Intel Corp. heavily criticized microprocessors based on ARM micro-architecture during Intel Developer Forum in Taipei, Taiwan, claiming that modern smartphones could do a lot more if powered by higher-performance chips. The company even slammed Apple iPhone, a rather popular gadget, for low performance.
“The smartphone of today is not very smart. The problem they have today is they use ARM,” said Pankaj Kedia, director global ecosystem programs at Intel Corp., reports ZDNet web-site.
In fact, ARM processors power 98% of all cellphones sold worldwide and currently the company is mulling about entering the market of mobile Internet devices (MIDs). In fact, Texas Instruments OMAP (Open Multimedia Application Platform) microprocessors with ARM architecture and PowerVR graphics cores already power Nokia’s N770, N800 and N810 Internet tablets, which can easily be considered as MIDs, just like Apple iPhones.
Intel is trying hard to popularize MIDs that run Intel Atom x86 central processing units, claiming huge performance advantages of its chips over ARM architecture.
“If you want to run full Internet, you are going to have to run an Intel-based architecture. Intel processors achieve two to three times the performance of ARM equivalents,” said vice president of the mobility group and director of strategic planning of platform architecture and software for the ultra mobility group.
According to Mr. Wall, even though Apple iPhone has advanced user interface and some other benefits over competing offerings, it is too slow, which is why demanding applications will hardly work on it.
“Any sort of application that requires any horse power at all and the iPhone struggles,” said Mr. Wall.

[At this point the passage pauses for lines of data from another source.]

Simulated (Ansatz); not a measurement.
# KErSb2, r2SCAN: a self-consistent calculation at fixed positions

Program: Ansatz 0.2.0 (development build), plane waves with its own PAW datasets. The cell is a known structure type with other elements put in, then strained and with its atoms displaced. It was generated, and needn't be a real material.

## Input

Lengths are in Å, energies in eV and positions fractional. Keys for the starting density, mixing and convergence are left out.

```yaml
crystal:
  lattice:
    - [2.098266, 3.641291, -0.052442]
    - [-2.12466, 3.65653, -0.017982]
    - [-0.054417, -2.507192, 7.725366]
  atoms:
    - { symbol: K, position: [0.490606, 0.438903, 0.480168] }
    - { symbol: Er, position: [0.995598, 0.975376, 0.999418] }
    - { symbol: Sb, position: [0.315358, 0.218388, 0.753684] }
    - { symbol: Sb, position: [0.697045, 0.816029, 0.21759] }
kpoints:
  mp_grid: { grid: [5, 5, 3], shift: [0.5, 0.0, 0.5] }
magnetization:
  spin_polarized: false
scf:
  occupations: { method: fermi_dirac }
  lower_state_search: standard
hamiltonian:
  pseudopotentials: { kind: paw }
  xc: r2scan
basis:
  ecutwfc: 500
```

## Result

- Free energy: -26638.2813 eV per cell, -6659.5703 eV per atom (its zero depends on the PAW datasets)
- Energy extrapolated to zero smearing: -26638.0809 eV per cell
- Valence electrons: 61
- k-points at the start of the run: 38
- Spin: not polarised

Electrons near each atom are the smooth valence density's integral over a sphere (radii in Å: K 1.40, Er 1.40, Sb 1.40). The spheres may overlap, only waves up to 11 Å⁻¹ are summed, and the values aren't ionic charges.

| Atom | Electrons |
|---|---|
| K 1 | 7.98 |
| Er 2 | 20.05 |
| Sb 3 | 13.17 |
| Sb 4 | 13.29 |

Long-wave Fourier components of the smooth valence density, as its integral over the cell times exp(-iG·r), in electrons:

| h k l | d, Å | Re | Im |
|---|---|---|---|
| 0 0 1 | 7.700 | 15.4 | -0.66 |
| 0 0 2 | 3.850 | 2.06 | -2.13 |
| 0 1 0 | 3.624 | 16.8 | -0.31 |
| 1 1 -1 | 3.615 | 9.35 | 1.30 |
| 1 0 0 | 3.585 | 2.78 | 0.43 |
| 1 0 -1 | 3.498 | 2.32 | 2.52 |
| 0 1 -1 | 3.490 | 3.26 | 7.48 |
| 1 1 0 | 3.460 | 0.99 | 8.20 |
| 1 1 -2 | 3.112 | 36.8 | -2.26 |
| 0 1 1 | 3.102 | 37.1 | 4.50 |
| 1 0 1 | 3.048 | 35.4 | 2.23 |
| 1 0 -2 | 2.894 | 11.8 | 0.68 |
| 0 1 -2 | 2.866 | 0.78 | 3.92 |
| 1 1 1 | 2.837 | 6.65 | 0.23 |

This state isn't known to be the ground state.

It is logical for Intel to criticize ARM processors’ low performance. However, one definite advantage that those chips have over Intel’s is low power consumption. Nevertheless, Apple iPhone gadgets are often condemned for short battery life. Still, business-oriented phones by companies like Nokia offer email and Internet browsing amid much longer life without a charge.
There is always a trade-off between performance and battery life in case of mobile devices. While Intel Corp. does understand it when it comes to notebooks, it still praises only performance when it comes to handhelds.